The premise of project based learning (PBL) is autonomy, which has always been the goal of our little home school.  Yet it is this very autonomy which has brought the challenges this term.  Autonomy, much like everything else, is relative.  I have always given the children a lot of say in what they learn, and to a lesser extent how they learn it.  This year’s project based learning has brought with it a significant increase in terms of the role the children have to play in their own education, and a corresponding decrease in my role as their teacher.  I do maintain control over the topic they are to study, and I suppose on the resources available to them to study it with.  Apart from that though, they are on their own, unless they ask for help.

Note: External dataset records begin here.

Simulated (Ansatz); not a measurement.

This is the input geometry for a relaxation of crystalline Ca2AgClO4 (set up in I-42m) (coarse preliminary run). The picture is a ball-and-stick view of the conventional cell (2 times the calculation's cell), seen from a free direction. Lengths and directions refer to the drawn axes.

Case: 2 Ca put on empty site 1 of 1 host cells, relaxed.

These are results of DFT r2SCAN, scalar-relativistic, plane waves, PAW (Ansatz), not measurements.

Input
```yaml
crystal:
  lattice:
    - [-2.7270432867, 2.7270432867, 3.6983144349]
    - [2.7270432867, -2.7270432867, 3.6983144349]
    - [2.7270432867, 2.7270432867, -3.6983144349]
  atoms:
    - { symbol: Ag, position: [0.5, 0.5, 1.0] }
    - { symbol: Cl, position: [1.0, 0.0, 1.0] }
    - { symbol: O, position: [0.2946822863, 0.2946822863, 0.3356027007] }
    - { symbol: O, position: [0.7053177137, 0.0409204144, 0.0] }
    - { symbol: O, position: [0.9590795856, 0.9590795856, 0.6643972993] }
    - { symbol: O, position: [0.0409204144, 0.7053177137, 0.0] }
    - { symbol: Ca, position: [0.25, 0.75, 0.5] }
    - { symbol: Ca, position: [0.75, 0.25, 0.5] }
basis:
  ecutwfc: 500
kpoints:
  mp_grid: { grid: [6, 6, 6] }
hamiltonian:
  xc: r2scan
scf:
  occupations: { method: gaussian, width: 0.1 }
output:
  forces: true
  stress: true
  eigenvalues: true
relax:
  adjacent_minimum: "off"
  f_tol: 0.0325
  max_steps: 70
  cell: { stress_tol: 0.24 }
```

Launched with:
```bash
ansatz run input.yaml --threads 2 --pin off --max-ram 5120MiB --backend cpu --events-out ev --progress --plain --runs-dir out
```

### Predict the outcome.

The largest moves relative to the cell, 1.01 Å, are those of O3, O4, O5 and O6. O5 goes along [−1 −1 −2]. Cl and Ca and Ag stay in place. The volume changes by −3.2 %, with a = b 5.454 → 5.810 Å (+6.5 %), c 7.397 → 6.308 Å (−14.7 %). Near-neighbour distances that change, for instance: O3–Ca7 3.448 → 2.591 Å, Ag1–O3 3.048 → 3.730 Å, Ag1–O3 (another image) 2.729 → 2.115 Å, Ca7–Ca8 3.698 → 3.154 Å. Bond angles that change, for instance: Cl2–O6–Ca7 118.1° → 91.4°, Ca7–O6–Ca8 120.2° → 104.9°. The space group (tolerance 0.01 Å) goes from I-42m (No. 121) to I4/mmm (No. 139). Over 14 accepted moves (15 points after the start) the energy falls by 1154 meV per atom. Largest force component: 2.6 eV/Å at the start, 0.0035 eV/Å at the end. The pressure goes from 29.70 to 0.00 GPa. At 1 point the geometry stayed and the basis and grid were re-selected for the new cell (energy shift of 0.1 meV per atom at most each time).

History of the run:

Last term, despite the relative success of our experimentation with PBL, I had highlighted a few areas of improvement.  These included:

  • Shortening the term.  Twelve weeks was too long for such a concentrated effort, so we shortened it to six weeks.  This has been a huge improvement and seems about the right time before we need a break.
  • Ensuring L11 got the support she needed.  L11 works well independently and is very sure of what she wants to do and how to go about it.  However, she likes to have the reassurance of my presence and the availability of help should she need it.  Again, this has worked well this term and she has produced some lovely work, unhurriedly finished and enjoyed from start to end.
  • All of us, bar T12, felt that we needed to define the project with more precise parameters.  The girls hoped this might help to rein them in a bit and not feel too overwhelmed.  This worked well for both C11 and L11.
  • T12 wanted to be totally autonomous with no input at all from me.  I was more than happy to give him that, given in the past he has shown me nothing but hard work and reliability with some fabulous results.  In retrospect, I think it was too soon.  Without any accountability at all, he had no one to help keep the momentum of the project going, and found he had little time to finish his final film.
  • C11 and I had discussed and agreed that her project would be much more defined and specific, and well within her capabilities.  Last terms project had overwhelmed her, and she had required a lot of help from me.  This had the effect of stealing the joy she would have had if the work had been primarily her own.  This term she chose to concentrate on writing which is her strength.  This was a good choice and in terms of writing she did well.  However, she too, along with T12 struggled to maintain the enthusiasm she had at the start of the project.  And again, like T12, had to rush to finish her final project
  • C11 and I had also discussed the need for me to be involved at every stage.  And it is here I feel I really let her down.  Each time I asked how she was getting on she would reply ‘brilliantly, I’ve almost finished’ so I left her to her own devises content she was doing well.  It was only in the last few days I realised she was not quite as on the ball as she would have had me believe.  Don’t get me wrong.  I don’t think she was being deliberately deceptive.  I think she probably believed she had almost finished.  It was her own inexperience which prevented her from realising she was getting behind.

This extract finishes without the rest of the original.